View Full Version : Thoughts on focoism
flaming bolshevik
29th July 2014, 20:47
What are your thoughts on focoism? Could it be applicable in the first world given the right conditions?
Zoroaster
29th July 2014, 23:17
Vanguard parties in general are kinda bullshit. Maybe the mass party, but Leninist politics are a dead end. Read some Luxemburg or some Redstar2000.
Edit: Sorry if I sounded rude.
A Revolutionary Tool
30th July 2014, 01:18
Well usually these are peasant based. In the U.S. for example I think it'd be pretty difficult, especially with the amount of farm work done by migrant workers. And even if theoretically it could be applied would we want it? Small groups of guerrilla fighters leading the revolution? I could see guerrilla warfare being organized and used as part of a general strategy during an actual revolution but not as being the center of the struggle or being the revolutionary leadership.
Prometeo liberado
30th July 2014, 05:28
No. Just ask the Columbians. What with drones and all the other advances made by the U.S. military to combat these kinds of situations I don't see it as a possibility. BTW Focoism is in fact in direct conflict with Leninism.
Orange Juche
1st August 2014, 04:03
Vanguard parties in general are kinda bullshit. Maybe the mass party, but Leninist politics are a dead end. Read some Luxemburg or some Redstar2000.

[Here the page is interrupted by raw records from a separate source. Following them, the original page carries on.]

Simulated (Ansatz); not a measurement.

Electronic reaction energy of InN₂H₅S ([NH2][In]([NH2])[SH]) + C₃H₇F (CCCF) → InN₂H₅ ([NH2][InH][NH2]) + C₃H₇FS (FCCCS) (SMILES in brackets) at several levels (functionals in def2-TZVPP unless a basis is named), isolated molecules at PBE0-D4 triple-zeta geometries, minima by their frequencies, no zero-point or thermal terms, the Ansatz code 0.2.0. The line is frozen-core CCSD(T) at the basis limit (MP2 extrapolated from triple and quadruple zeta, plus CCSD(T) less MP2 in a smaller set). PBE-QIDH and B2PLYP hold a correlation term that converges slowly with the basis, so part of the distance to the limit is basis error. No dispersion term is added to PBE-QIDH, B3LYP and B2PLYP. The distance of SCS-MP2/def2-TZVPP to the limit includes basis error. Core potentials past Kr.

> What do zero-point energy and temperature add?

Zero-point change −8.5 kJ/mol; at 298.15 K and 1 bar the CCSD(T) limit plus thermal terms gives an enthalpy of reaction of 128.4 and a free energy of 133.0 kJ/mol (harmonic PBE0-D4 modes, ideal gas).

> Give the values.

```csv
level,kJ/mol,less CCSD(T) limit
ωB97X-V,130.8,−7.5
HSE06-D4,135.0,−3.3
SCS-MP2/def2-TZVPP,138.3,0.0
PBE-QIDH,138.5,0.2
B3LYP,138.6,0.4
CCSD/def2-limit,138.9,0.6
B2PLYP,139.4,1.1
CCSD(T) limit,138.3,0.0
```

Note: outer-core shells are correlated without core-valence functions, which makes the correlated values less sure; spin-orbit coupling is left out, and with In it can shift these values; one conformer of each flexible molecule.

Ain't that the focon truth. :lol:
Sinister Cultural Marxist
7th August 2014, 04:37
Aside from what others have said, there really aren't any countries where focoism is possible as a strategy to pursue, let alone one which can lead to an authentic proletarian revolution. Focoism came out of a Latin American context where most states were run by military dictatorships, and where the threat of such a dictatorship was ever-present in those with some kind of republican democracy. Imperialism found more efficient models, and the USSR collapsed. This is why small guerrilla bands have largely fared quite poorly for the most part in Latin America in the past couple of decades. In Colombia, the only country where there is still a large number of militants, FARC and the ELN are looking for a negotiated way out of the conflict after a decade or so of retreat. The other groups in other countries are too small to do anything, and with the exception of a few big names like the Shining Path, don't get much attention.